Wednesday, July 09, 2008

Brett Favre is an Accomplished Texter (and why this is apparently more important than anything else)

In reviewing sports news on the national level over the past few days, one story has seemed to be placed on a level above all others. Does it involve Major League Baseball, a league actually playing games at the current time? Nope. How about the NBA, which just had its draft and now has begun summer league play? Nuh uh. Then surely it must be something involving track and field, where some of the nation's top athletes just qualified to compete at the Olympic games this summer? Wrong again.

No, the one story that kept flying into my face like a persistent mosquito was this: "Report: Favre sends text message to Packers' GM."

Yes, my friends, we have reached the point in our society where a simple report of one person texting another is the top news of the day.

I understand Favre was a great quarterback. I understand he's a legend in Wisconsin. I know he can still make an impact if he plays next year. I even have an interest in the Packers this year, thanks to one of their draft picks.

... but still... The story being reported is this: A guy sent a text message to his old boss.

Again, this is the top news story of the last three days. A text message.

I have so many problems with this method of journalism, I have no idea where to begin. It's time for rambling bullet points...

- Guess what an "unconfirmed report" basically amounts to... That's right, kids, a rumor. It's my opinion that the object of the "news" is to report facts, not spread rumors. Can rumors be mentioned? Sure. But it should be emphasized that the rumor is just that. And rumors should not be analyzed.

- A text message is not news. Think about all the text messages you have sent. Do you consider them newsworthy? Am I going to see a story on a kid sending "UR dumb.. j/k, lol! :)"* to his friend on the 10 p.m. news tonight?

*Please note that this "text language" was used only to make a point. I still believe it should be banned in 49 states.

- Who reports on a text message, anyway? Was somebody peeking over Farve's shoulder as he typed? Does news companies now have guys on the inside at AT&T? Do we have any reports on whether Mr. Favre used a winking smiley at the end of his text?

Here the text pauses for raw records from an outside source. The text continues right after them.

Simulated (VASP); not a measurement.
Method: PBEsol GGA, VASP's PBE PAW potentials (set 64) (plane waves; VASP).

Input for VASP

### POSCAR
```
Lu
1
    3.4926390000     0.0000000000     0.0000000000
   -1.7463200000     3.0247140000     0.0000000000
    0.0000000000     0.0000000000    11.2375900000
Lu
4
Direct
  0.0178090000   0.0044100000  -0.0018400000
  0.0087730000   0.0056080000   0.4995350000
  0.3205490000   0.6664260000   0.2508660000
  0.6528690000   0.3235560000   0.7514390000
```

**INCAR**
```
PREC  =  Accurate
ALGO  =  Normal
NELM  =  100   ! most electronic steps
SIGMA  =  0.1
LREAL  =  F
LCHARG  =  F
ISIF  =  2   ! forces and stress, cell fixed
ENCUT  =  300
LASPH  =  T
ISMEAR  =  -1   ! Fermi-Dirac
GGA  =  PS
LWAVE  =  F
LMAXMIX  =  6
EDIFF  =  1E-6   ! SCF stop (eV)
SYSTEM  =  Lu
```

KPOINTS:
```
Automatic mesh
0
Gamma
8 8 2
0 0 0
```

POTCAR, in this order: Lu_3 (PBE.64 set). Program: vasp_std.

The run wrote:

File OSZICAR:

- Favre hasn't even missed a game since he retired. Does this even count as retirement? That's like me saying I'm retiring from my job, but I'll unretire at 8 a.m. tomorrow. This is too much. I'm retiring from writing.


...Hey, I miss writing. I'm going to unretire.

- I have to reiterate, the story taking 10 minutes of reporting on a national sports program is about a guy typing maybe 10 words into a portable electronic device and hitting a "send" button. That's it. I sent a text yesterday evening. Feel free to call the newspaper with that lead.

On another level, I think this just speaks to the problem with sports journalism today. Athletes are overhyped. Stories are overblown. "Experts" are overexposed. The focus seems to be on everything but the reason people are fans in the first place - the games.

When I watch a sports news program, I expect to get the latest news on what is happening in the world of sports. I want highlights on the night's games. I want updates on current standings, streaks, and playoff races. I'll even take a report on an athlete returning from injury.

Notice what is missing from the above paragraph? "Reports" of a retired athlete sending a text message. Stories about one of the best players in baseball possibly dating a 50-year-old pop star. Talks of scandal when pictures surface of a young NFL quarterback surrounded by co-eds in a hot tub. Anything involving a contest that decides who is "now" or what is "titletown." ... I'm not interested.

I have to quit typing now. There's a Royals game on, and if I don't watch I'll have to rely on the 23 seconds spent recapping the game on the sports news tonight. Who has time for game recapping when there may be a report of a new text message?